Fiber context changes are not a significant influence. I've created a 
proof of concept HTTP-server based in vanilla OS calls a while ago and 
got almost no slowdown compared to using only callbacks. The performance 
level was around 200% of current vibe.d.

Having said that, the latest version (0.7.27-alpha.3) contains some 
important performance optimizations over 0.7.26 and should be used for 
comparisons. 0.7.26 also had a performance regression related to allocators.

Jan 03 2016

=?UTF-8?Q?S=c3=b6nke_Ludwig?= <sludwig outerproduct.org> writes:

Am 31.12.2015 um 13:44 schrieb Daniel Kozak via Digitalmars-d:
 vibe.d has (probably) bug it use threadPerCPU instead of corePerCPU in
 setupWorkerThreads, here is a commit which make possible to setup it by
 hand.

 https://github.com/rejectedsoftware/vibe.d/commit/f946c3a840eab4ef5f7b98906a6eb143509e1447

 (I just modify vibe.d code to use all my 4 cores and it helps a lot)

 To use more threads it must be setup with distribute option:

 settings.options |= HTTPServerOption.distribute;
 //setupWorkerThreads(4); // works with master
 listenHTTP(settings, &hello);

For me, threadsPerCPU correctly yields the number of logical cores (i.e. 
coresPerCPU * 2 for hyper threading enabled CPUs), which is usually the 
optimal number of threads*. What numbers did you get/expect?

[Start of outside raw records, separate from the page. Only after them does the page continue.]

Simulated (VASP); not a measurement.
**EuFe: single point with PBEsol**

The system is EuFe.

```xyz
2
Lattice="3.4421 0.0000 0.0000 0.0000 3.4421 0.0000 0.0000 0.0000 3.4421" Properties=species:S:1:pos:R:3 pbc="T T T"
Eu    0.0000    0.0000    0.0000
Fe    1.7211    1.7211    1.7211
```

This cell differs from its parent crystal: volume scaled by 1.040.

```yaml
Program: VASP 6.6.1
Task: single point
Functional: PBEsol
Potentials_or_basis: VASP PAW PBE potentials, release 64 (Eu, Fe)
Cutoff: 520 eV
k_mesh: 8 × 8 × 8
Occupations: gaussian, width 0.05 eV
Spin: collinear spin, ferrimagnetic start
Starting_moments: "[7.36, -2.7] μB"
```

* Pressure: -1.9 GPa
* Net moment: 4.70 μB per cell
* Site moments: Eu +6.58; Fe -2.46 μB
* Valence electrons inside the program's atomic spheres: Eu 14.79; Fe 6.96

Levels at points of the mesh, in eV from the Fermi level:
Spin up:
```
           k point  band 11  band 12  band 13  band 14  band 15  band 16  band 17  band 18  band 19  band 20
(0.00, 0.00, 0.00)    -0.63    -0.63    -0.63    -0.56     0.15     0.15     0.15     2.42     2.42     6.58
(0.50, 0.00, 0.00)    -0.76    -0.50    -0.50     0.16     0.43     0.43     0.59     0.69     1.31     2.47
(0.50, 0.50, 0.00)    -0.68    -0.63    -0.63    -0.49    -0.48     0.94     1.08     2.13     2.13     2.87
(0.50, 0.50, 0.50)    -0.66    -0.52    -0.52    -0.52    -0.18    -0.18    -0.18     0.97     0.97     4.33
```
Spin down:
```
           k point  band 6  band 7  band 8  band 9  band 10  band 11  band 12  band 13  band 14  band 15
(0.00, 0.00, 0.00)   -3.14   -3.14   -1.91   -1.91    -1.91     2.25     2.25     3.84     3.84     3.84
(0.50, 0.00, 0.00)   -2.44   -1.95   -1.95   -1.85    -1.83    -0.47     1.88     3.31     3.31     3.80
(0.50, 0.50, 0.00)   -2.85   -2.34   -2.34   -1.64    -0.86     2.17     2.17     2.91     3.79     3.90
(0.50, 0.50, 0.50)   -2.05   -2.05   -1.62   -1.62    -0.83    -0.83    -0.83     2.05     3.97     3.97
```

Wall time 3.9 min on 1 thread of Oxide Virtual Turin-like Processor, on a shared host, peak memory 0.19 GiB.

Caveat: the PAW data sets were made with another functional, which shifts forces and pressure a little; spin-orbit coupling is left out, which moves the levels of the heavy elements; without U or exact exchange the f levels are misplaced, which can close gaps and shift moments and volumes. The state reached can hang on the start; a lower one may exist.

One actual issue could be that, judging by the name, these functions 
would yield the wrong numbers for multi-processor systems. I didn't try 
that so far. Do we have a function in Phobos/Druntime to get the number 
of processors?

* Granted, HT won't help for pure I/O payloads, but worker threads are 
primarily meant for computational tasks.

Jan 03 2016

Daniel Kozak via Digitalmars-d <digitalmars-d puremagic.com> writes:

V Mon, 4 Jan 2016 08:37:10 +0100
Sönke Ludwig via Digitalmars-d <digitalmars-d puremagic.com> napsáno:

 Am 31.12.2015 um 13:44 schrieb Daniel Kozak via Digitalmars-d:
 vibe.d has (probably) bug it use threadPerCPU instead of corePerCPU
 in setupWorkerThreads, here is a commit which make possible to
 setup it by hand.

 https://github.com/rejectedsoftware/vibe.d/commit/f946c3a840eab4ef5f7b98906a6eb143509e1447

 (I just modify vibe.d code to use all my 4 cores and it helps a lot)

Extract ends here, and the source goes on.